By BRADEN LAMMERS
A tentative deal may have been reached to fund Jeffersonville’s communications department after the city council cut its budget earlier this month.
The city’s communications budget was cut out of the 2014 budget the council approved Monday on its final readings. The budget was submitted to the state and will likely be certified early next spring by the Department of Local Government Finance.
City Council President Connie Sellers said the removal of the entire communications budget by the council was an error.
“The only thing we wanted cut was the newsletter,” Sellers said. “I think we’re going to make a special appropriation next meeting to add that back in. I think we’ve got it worked it out.”
The council is expected to meet at its next regular meeting on Nov. 4.
Jeffersonville Mayor Mike Moore was upset when he found out the communications budget was cut. He said ProMedia is meeting the goal of what a communications department should do, informing people, and has black and white numbers that show the growth. While he agreed that he spoke with Sellers Wednesday, he said he wasn’t sure that a deal was worked out.
Earlier in the week City Councilman Dennis Julius sent out an email to the council that requested ProMedia’s budget be cut for 2014.
“The only other change I would like to make is for ProMedia,” Julius wrote. “I am not in support of $4,500 per month for social networking. I think we have cut the newsletter and I would like to cut this as well.”
Multiple calls to Julius Wednesday were not returned as of press time.
Dan Williamson, owner of ProMedia Group, said he met with four council members last week and gave a presentation as to what ProMedia has done to publicize the city before the 2014 budget had been completed.
According to a presentation given by ProMedia, the city’s Facebook page averaged about 35,000 page views during the first three quarters of the year and about 17,000 unique visits during the second and third quarters this year.
“My goal in coming in and partnering with the city was to cast the positive and there is a lot of good that isn’t always communicated,” Williamson said. “It’s positive messaging. My whole goal was to find those stories, get those stories and put a spotlight on them to let the people know there are great things going on in the city.”
ProMedia was hired by the city’s administration after its previous communications director was fired.
Before Leah Farris, the city’s former communications director was terminated, the city council moved the money to fund the position under the city’s parks department.
City Councilman Ed Zastawny said the council supported Farris, but the move to the parks department was to ensure that she was doing more than serving as the mayor’s communications director. After the move to the parks department, Farris was let go and the board of public works contracted with ProMedia in November 2012 to take over the city’s communication duties.
The deal drawn up at the time paid ProMedia $4,800 per month, or $57,600 annually. According to the city’s budget in 2013, the communications department funding was in a parks department line item for a newsletter. But the costs were a combined total for both a quarterly newsletter and the salary for a communications director, which was being filed by the contract with ProMedia.
The line item totaled $87,400 in 2013. That line item was removed in 2014.
An attempt was made to move the funding into the board of public works budget earlier this year, after a certified budget was returned by the Department of Local Government Finance. The council voted in April on an appropriation ordinance to address cuts made to the parks budget, but chose not to move the requested $87,400 from the parks budget into the board of public works budget.
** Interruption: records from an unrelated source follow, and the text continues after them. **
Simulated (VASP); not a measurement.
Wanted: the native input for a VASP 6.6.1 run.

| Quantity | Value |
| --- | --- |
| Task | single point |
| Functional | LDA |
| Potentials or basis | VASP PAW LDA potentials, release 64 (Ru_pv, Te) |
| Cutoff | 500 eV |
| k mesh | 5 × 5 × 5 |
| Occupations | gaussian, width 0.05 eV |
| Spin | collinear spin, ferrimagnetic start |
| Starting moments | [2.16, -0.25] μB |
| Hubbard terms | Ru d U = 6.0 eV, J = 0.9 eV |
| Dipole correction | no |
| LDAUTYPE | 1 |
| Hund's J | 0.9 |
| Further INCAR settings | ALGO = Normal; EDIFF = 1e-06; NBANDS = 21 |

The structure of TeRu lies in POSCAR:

City Controller Amy Deering said for 2014, the money for communications was moved to the board of public works budget and was within the “other services” line item. The total requested in the other services line item in 2013 was $31,640. The new total requested in 2014 totaled $107,600.
“We had moved that budget in the proposal for next year into the board of public works,” Deering said. “That’s technically where it was cut from during the meeting.”
The amount the council approved was $31,640, cutting the $75,960 that was designated for communications.
WHAT PROMEDIA HAS DONE
When the New Albany-based communications company took on the role of Jeffersonville’s communications arm, it was responsible for creating a monthly video news release, maintaining the city’s social media outlets — including Twitter and Facebook — managing the city’s website and publishing a quarterly newsletter for the city.
“Every day we’re looking for ways to communicate with the residents of the city of Jeff and keep them informed of the activities of the city government — which includes the mayor’s office, includes the council, it includes all the departments within the city government — and what is going on within the city,” Williamson said.
One of the company’s main efforts is the interaction the city has on Facebook, which has more than doubled to 5,000 likes, or followers, since it took over managing the account.
“Our activity is basically to populate Facebook, Twitter and social media and the website with content news, stories and event that are pertinent to the constituency here in Jeff,” Williamson said. “The newsletter was a printed version of the activities we would do. Not everybody is connected to social media and the web, so we provide another area to do that.”
He added that the company is getting ready to launch a new website it has been working on for the city’s parks department, which is how the company became involved with Jeffersonville originally. ProMedia was hired to redesign Jeffersonville’s website when Moore’s administration took office.
The purpose behind hiring ProMedia to act as a third-party contractor for the city’s communications was to reach a compromise between the city’s administration and council over what was been disseminated in Jeffersonville’s name.
Despite highlighting the council in some content and having an open-door policy for communication, Williamson said no one took him up on the offer.
“When I, time and time again, requested council members to engage with me in communication and to let them know this vehicle is theirs, this is their ability to communicate with people, they chose not to,” Williamson said.
At the time Moore contracted with ProMedia in 2012 he said it should resolve concerns the council had cited about the position being under the administration’s direction.
City Councilman Bryan Glover, during the board of public works meeting in which the contract was approved for ProMedia, he said it was an excellent compromise that satisfies both the administration and the city council.
“They wanted to take the political nature out of the position, I think this actually does that,” he said in 2012. Glover, however, abstained from voting on the contract.
However, the cuts made to the budget, removing the communications department, were seen as a political move.
“I think it’s obvious, the council does not want transparency,” Moore said. “They are not interested in keeping the people of Jeffersonville informed.”
And Moore was not the only one who saw the move as politically motivated.
“For a city like Jeff to have such a robust communications initiative up and running for them, at such a little expense, and then for the city council to say there is no value to that, it’s just mind-boggling to me,” Williamson said. “It seems to me it is very politically motivated.”
But Sellers said the council’s intention was to cut only the city newsletter.
She added it is necessary to have someone maintain the city’s websites, but added she would like to see the council address the quarterly newsletter.
“There has to be a better way to get that out because it’s very expensive,” Sellers said.
Zastawny agreed and said he was not pleased with the newsletter, especially the most recent version that was produced.
He added that he was obviously unhappy when the contract with ProMedia was approved and would like to see the city move back to having an individual employed by the city act as its communications director.
“[I] preferred an employee, because they were in-house,” Zastawny said. “I think that was missed with the contract with ProMedia.”
Zastawny, Sellers and Councilman Nathan Samuel were all members of the city council when the communications director position was first created in 2007.
Sellers said the city does need some sort of communications effort. “We need something,” she said. “I don’t see how we can just drop it.”